The organization originated in San Francisco. It now has offices in four metropolitan areas and works with immigrant and refugee job seekers across the country. All beneficiaries are fully work-authorized, speak fluent English, and have, on average, seven years of professional experience in their area of expertise. “Approximately 70% of the people we serve are unemployed and 30% are under-employed. It is not just detrimental to them; it is also harmful to local economies, which loses out on their potential,”observes Eben Cathey the former Program Director for the central region of the United States.

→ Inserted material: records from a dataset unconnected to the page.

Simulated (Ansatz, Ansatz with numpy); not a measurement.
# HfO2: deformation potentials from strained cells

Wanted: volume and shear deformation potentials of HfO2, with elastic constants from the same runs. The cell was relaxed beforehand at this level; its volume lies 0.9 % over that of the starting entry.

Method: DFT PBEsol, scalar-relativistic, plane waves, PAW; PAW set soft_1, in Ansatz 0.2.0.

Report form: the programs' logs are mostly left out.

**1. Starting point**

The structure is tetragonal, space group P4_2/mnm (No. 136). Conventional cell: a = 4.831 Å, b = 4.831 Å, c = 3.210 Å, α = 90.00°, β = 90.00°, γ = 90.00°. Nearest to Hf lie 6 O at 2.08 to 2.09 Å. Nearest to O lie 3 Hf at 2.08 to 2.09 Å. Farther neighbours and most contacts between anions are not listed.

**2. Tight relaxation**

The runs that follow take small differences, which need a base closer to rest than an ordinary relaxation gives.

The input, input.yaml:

In-depth Understanding of the American Job Market
Major obstacles newcomers face are a lack of professional networks and unfamiliarity with the American job market and its cultural practices. That is where Upwardly Global comes in. All beneficiaries begin by completing an online core training to learn how to adapt their resumes to U.S. standards, develop a network, and prepare for job interviews. For tEben Cathey, this education is crucial: “In the United States, for example, we do not put a photo on our resume. If there are 10 identical resumes and yours has a picture, that is the one the recruiter will automatically discard without even reading it. In other cultures, it’s just the opposite.” In the second phase of the program, the beneficiaries receive individual support from an adviser.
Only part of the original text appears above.